Back in the eighties, Danish pop duo, Laid Back, were positively at the forefront of laid back pop with tracks like 'Sunshine Reggae' and 'Maybe I'm Crazy' going number one the world over. 'Sunshine Reggae' actually reached number one in a whopping 22 countries, shifting more than 20 million copies in the process. Despite this impressive run in the early half of that decade, the pair have practically disappeared from the musical map, drifting further into obscurity as the years progressed. To those who remember the pair, it may come as a shock to learn that they never disbanded and are still going strong today.

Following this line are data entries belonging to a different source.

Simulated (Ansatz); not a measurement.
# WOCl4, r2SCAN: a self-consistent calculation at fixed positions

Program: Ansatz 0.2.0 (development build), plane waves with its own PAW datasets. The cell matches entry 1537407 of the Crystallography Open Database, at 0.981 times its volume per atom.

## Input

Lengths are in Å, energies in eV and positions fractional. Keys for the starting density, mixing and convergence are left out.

Cosyland is a mini-album; their 11th release over a 33-year career. In these 33 years, it doesn't seem as though the pair's musical tastes have changed a whole deal with the EP maintaining the same softly spoken, synth-infused, dreamy pop they first produced all those years ago. The EP encourages you to do exactly what it says on all those band t-shirts: 'get laid back.' However, it's fairly difficult to do that with all the surprises thrown at you throughout the album. It is fraught with jagged SFX and when John Guldberg enters a song, his vocals are more brooding than lulling. Let this serve as a warning for anyone wanting to buy an album full of ambience and a tinge of nostalgia - Cosyland shies from being ambient and, after three decades, they still sound positively nouveau.
Dream-pop heavyweights such as Beach House or even those of a more electronic persuasion like Chairlift would struggle to survive had it not been for Laid Back. The deep-breath vocals and the atmospheric, Bowie in Berlin-esque soundscapes are still as apparent here as it was in earlier releases. Wherever their old LPs lay in people's forgotten record collection, let Cosyland stand as a testament to a band who have undeservedly been cast into a musical abyss, yet keep on chugging along nonetheless.